Assistant U.S. Attorney General Stuart Delery told the U.S. Court of Appeals for the Second Circuit that Congress knew what it was doing when it passed and reauthorized a Patriot Act provision that allows the NSA to sweep up millions of phone records to mine them for data that links foreign terrorist organizations to people in the United States (See Brief).

But Second Circuit Judges Gerard Lynch, Robert Sack and Southern District Judge Vernon Broderick, had a number of questions for Delery, including whether Congress was aware of the scope of the Bulk Telephony Metadata Program when it was reauthorized with virtually no debate.

Lynch took issue with Delery’s argument that the circuit lacked jurisdiction, saying it forced the court to make a choice that could lead to a far more sweeping decision.

“You’re requiring us to decide a question of constitutional law—to decide either … the government is precluded from doing this kind of thing,” Lynch said. “Or, on the other hand, to say that nobody has any constitutional right to privacy on anything, anymore.”
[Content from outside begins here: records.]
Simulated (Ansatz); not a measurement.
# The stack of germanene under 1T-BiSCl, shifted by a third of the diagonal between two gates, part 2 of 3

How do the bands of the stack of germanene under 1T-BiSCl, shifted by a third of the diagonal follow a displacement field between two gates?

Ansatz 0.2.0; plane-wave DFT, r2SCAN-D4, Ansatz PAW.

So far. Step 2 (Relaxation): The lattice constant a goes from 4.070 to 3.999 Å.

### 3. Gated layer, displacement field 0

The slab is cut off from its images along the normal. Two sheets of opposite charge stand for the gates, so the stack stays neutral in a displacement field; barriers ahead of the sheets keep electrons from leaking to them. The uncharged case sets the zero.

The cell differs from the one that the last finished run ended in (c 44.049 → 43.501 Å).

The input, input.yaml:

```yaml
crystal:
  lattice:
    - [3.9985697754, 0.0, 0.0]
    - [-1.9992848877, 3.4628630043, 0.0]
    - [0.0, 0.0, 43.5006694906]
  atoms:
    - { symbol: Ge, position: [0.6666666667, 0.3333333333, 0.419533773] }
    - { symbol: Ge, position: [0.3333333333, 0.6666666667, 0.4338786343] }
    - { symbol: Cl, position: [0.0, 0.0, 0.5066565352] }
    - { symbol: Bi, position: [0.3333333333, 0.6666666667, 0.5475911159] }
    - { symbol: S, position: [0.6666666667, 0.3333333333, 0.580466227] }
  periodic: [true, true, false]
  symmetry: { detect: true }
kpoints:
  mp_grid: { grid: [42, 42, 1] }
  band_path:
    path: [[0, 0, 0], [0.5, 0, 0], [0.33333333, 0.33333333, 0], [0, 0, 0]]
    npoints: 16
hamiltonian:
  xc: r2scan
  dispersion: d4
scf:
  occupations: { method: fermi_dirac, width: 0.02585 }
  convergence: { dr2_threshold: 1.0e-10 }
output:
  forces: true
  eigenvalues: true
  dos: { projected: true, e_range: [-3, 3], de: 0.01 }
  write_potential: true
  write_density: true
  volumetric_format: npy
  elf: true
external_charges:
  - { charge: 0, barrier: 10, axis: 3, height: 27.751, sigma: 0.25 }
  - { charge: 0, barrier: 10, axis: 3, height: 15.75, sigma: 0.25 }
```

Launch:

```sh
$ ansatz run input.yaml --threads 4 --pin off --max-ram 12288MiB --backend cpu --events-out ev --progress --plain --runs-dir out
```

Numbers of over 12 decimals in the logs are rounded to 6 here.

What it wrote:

Delery, during two hours of arguments in American Civil Liberties Union v. Clapper, 14-42-cv, told the court that the program, which collects details that include the time and duration of calls to and from the United States, was “considered and approved by all three branches of government.”

“You actually don’t want us to address whether it was authorized by one of them,” Lynch said, referring to Delery’s argument that the Second Circuit lacks jurisdiction to consider challenges to the Patriot Act approved by the Foreign Intelligence Surveillance Court and reauthorized by Congress as Section 215, 50 U.S.C. §1861.

Alex Abdo of the American Civil Liberties Union argued that many members of Congress had not read the provision when it was reauthorized in 2010 and 2011, and there is a presumption that a court has the power to review agency action under the Administrative Procedure Act, in this case the NSA and the FBI (See Brief).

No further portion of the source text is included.